Tom Fawcett, Machine Learning Architect at Proofpoint, gave the San Francisco Bay Area ACM Data Mining SIG an insider’s view of email filtering on Monday, October 25th, 2010. Proofpoint has thousands of customers large and small and guarantees in their service level agreement that customers will get no more than one spam message per 350,000 emails. Tom pointed out that research on spam filtering has little to do with what companies do in practice in the “real world” and then he revealed a lot about how commercial spam filtering works.
Everyone applies induction looking for spam in “bags of words” but researchers have favored Support Vector Machines, random forests, and ensemble methods. Everyone then does cross validation and accuracies of 99% are common.
Industrial applications differ from academic research in part because spam is one of those areas where there is a continuing arms race as both spammers and filters become ever more sophisticated. Tom showed a number of examples of spam illustrating the fact that text models alone are insufficient.
In industry, multiple stages are used with more intensive text processing reserved for later stages after earlier simpler stages have already identified half or more of the spam. Proofpoint uses reputation models on the IP addresses of the sender and on domains and URLs, even taking into account how long the owner has held a domain and so on. They use Spam Assassin, a public domain regular expression and rule based content matching system. But that is just a small step in their overall process. It provides some of the information used but Proofpoint’s lexicon and content models provide most of the leverage.
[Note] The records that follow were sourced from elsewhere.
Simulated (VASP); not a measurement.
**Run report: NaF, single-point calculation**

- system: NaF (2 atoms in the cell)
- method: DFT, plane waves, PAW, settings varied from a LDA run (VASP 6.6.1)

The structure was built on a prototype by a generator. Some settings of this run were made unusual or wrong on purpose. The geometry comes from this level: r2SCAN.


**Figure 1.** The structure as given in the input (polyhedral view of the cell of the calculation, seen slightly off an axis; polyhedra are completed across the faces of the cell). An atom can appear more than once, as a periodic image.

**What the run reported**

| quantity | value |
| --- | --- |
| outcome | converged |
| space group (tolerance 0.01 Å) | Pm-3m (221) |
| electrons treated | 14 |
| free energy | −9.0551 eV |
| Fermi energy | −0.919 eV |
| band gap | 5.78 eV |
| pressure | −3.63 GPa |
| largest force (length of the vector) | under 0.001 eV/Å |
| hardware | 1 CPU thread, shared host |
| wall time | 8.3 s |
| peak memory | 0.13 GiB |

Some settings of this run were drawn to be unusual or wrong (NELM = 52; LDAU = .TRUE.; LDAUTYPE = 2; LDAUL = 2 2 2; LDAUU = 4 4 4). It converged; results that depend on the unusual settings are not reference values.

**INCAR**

Interestingly, while most researchers use a simple representation (bag of words) with complex learning methods such as Support Vector Machines (SVM), Proofpoint uses a complex representation including context markers, AND/OR rules as well as phrases and words. They use a very simple classifier and learning method: they use logistic regression to assign positive and negative weights to terms. SVM, random forests, ensembles and so on don’t offer much improvement. R^2 is about .95 so there is no need for better accuracy. This is because Proofpoint’s representation is sophisticated and already incorporates attribute interactions, conditional dependencies and so on. There are 1.3 million features going into the logistic regression.
A major advantage of having a simple classifier and using logistic regression is that it is comprehensible and transparent. A “white box” is better for this application than opaque “black box” approaches. When something is classified as spam, an analyst can run it through the classifier and show the terms that influenced the classification, their weights, and so on.
Proofpoint reparses their corpus every 24 hours and updates the classifier in about 1.5 hours. They age things out of their corpus so that it can change over time as spam changes over time. In order to be able to respond quickly to spam attacks, they also have a special “fast attack learning and response” system that adds new terms to the model every fifteen minutes. Usually the representation is wrong rather than the model, so it is not necessary to rebuild the model from scratch and it suffices to improve the representation by adding terms.
Proofpoint does well in competitions against their competitors in part because they do text analysis whereas many of their competitors only do IP and domain filtering. In an ongoing effort to stay ahead of spammers, link mining and network analysis are now being looked at as potential sources of information that can support spam identification.